"A MINE OF WEALTH TO EVERY ONE WHO IS INTERESTED IN THE HISTORY OF THIS GREAT CITY"
VALENTINE, David Thomas. Manual of the Corporation of the City of New York. New York: Thomas Snowden, 1842/3. 12mo (3-3/4 by 5-1/4 inches), original brown cloth, gilt arms of New York City.
1842-43 Valentine Manual, "one of the best and most used sources for information about New York City," preceded only by the virtually unobtainable Valentine Manual for 1841-42, with two large folding lithographic maps by Hayward—the color-outlined map of streets, and the "Plan of the City of New York," known as the Bradford map—along with two folding lithographed plates of "Croton Dam" and "Neuw Amsterdam 1659," complete in original cloth with gilt-stamped arms of the city.
Valentine's Manual was "one of the best and most used sources for information about New York City during three decades of the 19th century, published annually between 1841 and 1870 (except in 1867)." Before Valentine took an interest in the records of New York, no system had been in place to assure the archival preservation of municipal documents— so a great many public records "found their way into second-hand book- and print-shops [and] on into the outstretched hands of the covetous autograph- and relic-hunters" (Lawrence, ix). David Valentine stemmed this flow in 1830, when he became Deputy Clerk of the Common Council. Yet it took another ten years before Council would order the printing of pertinent records as a way of preserving them.
"Most of the maps which illustrated the manuals were lithographed by George Hayward" (Ristow, 257). This is complete with two very large folding maps by Hayward: color-outlined map of Manhattan from the Battery to 42nd Street, and "Plan of the City of New York from an Actual Survey Made by James Lyne"—both rarely present. The "Plan of the City," known as the Bradford map, was initially issued in 1731 by William Bradford, the first public printer for the New York province. It was "the first plan of New York engraved and printed in that city" (Ristow, 249). Also containing two engraved folding plates by lithographer Hayward: "Croton Dam" and "Neuw Amsterdam 1659." The Manual also includes the 1842 "Rules and Orders of the Board of Aldermen," listings of city officials and members of the city council, detailed sections on the city's public offices and schools, the post office and custom house, and much more.
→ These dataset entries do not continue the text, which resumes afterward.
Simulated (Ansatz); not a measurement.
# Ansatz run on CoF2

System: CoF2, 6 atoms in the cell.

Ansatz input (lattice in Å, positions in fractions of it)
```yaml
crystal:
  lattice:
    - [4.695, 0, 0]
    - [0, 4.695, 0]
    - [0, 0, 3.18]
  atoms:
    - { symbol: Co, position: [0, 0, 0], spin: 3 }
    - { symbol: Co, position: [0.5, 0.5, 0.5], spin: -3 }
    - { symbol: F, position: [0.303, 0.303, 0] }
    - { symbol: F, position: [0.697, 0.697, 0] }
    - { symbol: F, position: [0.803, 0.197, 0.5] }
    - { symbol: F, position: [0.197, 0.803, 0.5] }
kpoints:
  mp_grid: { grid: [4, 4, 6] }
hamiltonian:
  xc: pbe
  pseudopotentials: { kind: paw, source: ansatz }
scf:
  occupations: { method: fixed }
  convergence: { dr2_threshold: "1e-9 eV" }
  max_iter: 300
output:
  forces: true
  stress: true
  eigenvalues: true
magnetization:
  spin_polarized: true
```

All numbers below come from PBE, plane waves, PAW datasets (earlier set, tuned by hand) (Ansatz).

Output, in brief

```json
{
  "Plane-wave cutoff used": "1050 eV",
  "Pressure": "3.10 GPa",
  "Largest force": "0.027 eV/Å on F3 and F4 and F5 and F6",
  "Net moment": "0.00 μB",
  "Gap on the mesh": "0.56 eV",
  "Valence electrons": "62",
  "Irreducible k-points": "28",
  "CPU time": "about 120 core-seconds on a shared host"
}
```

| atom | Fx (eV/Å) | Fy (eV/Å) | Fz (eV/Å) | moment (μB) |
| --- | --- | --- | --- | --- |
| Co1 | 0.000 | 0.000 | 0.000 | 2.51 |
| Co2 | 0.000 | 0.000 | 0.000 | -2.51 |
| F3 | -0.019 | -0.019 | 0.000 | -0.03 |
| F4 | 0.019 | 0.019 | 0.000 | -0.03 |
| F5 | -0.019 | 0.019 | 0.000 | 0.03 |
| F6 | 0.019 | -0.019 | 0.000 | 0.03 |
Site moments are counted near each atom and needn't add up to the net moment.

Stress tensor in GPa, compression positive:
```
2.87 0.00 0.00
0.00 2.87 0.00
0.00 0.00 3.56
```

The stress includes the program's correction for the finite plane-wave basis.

Ristow, 257. With early owner bookplate of noted bibliophile Frank Earle Hayward, who was a member of the Bibliophile Society of Boston, the Society of the Sons of the American Revolution, and the Order of Washington. While he shares the name of lithographer Hayward, we found no direct family connection. Born in 1869, Frank Earle Hayward was the son of prominent New Yorker John W. Hayward. The bookplate was by New York engravers Ames and Rollinson, circa 1900.
Interior fresh, folding map with expert paper repairs; bright gilt-stamped original cloth with expert repairs to joints and spine ends. A highly desirable near-fine copy, rarely found complete.